Why are courts so soft on rapists?

Rape and sexual assault are crimes where leniency is generous

Before the Nirbhaya gang-rape, there was the Chhawla case. It was in the same year of 2012, in February, many months before the Delhi gang-rape that brought a country onto the streets.

A 19-year-old, the daughter of a security guard, was pulled into a moving car and raped and killed on her way back from work. Much like Nirbhaya, in this sexual assault, too, car parts, glass bottles and metal were used to attack and violate her. The men, in this case, were known to her; one was reported to be especially outraged that she had dared to spurn his interest. Her mutilated and decomposed body was found later in Haryana.

Her parents fought a long and lonely battle for justice. The men were put on death row and the High Court called them predators and trained bloodhounds.

These men, much like the convicts in the Bilkis Bano gang-rape case, are now free.

Illustration: Bhaskaran Illustration: Bhaskaran

Unlike in the Bano case, where the guilt of the rapists was never questioned; here the men have actually been acquitted on the grounds that prosecution had failed to follow process and had taken far too many shortcuts. They could not, the judges ruled, prove guilt beyond a reasonable doubt.
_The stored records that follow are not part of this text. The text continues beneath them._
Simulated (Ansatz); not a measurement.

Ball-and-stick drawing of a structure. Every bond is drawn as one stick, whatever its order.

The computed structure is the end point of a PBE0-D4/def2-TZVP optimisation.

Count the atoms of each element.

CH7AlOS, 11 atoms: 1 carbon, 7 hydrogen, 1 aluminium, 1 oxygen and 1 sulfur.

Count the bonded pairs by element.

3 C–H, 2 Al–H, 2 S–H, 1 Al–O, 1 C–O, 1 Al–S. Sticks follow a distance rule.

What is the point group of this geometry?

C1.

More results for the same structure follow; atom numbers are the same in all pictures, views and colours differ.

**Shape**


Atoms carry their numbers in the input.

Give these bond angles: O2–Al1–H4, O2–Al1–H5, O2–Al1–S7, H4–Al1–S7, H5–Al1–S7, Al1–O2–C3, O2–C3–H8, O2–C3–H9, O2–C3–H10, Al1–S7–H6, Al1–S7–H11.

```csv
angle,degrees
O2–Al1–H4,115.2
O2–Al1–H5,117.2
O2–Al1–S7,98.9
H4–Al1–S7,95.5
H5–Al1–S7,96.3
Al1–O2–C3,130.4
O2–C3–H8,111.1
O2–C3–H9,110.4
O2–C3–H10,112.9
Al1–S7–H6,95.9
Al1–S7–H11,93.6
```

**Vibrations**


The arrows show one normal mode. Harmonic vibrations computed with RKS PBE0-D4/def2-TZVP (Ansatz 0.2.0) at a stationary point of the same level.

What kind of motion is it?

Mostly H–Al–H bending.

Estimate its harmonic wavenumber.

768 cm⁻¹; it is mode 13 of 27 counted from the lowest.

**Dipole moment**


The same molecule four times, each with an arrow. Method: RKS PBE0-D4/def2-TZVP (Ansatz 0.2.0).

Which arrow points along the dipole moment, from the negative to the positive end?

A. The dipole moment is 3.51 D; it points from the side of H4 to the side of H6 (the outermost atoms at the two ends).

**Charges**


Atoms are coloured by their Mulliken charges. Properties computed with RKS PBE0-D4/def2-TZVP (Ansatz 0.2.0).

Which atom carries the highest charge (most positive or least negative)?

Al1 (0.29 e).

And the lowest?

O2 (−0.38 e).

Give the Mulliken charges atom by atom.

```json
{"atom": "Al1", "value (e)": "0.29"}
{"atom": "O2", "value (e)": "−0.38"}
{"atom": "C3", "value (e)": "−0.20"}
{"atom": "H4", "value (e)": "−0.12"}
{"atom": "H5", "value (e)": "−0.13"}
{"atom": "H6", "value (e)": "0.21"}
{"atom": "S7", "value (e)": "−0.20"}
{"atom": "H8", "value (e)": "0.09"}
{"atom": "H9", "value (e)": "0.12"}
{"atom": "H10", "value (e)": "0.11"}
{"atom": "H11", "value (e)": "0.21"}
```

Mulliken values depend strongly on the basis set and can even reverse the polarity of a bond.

The Supreme Court may have gone by the book when it decided on their release. But what really stays with people—especially women—is the image of the devastated parents, hunched over in helpless tears on the lawns of the Supreme Court. They say, after this sudden turn, they have lost the will to live. The prosecution’s failure cannot be the victim’s punishment. But that is precisely what has happened here. That a young woman was sexually abused and murdered is not in doubt. And, yet, think for a moment of the despair of the parents, who believe they are in this situation only because they are poor.

In the same week the Madhya Pradesh High Court suspended the 25 years of rigorous imprisonment sentence to a gang-rape convict. The reason? That he had already spent close to six years in jail and there was no likelihood of an early hearing of his appeal.

Once again the slow-moving wheels of justice—certainly not something the rape survivor or victim should be answerable for—effectively meant that six years was considered time enough for the convict.

All three cases—Bilkis Bano, Chhawla and MP—reflect an underlying prejudice. That rape and sexual assault are crimes where leniency is generous. For courts that often put complex or sensitive cases on the back-burner, and where hearings for closure and justice usually move at a snail’s pace. This is nothing but the trivialisation of sexual violence and of the gravity it deserves in response. It is the same mindset that has, on occasion, made judges suggest that rapists marry the women they have assaulted. We have seen this suggestion made by no less than a chief justice at one point, who advised, in open court, that this would be one way of staying out of jail.

Such judgements have been delivered by both men and women.

And the Supreme Court may do well to explain this thinking—and the spate of recent acquittals of rape convicts—to the public at large.

Else, these are developments that would discourage other women from pursuing justice in instances of sexual abuse and violence.

And it would mean that after Nirbhaya, nothing—or precious little—has actually changed.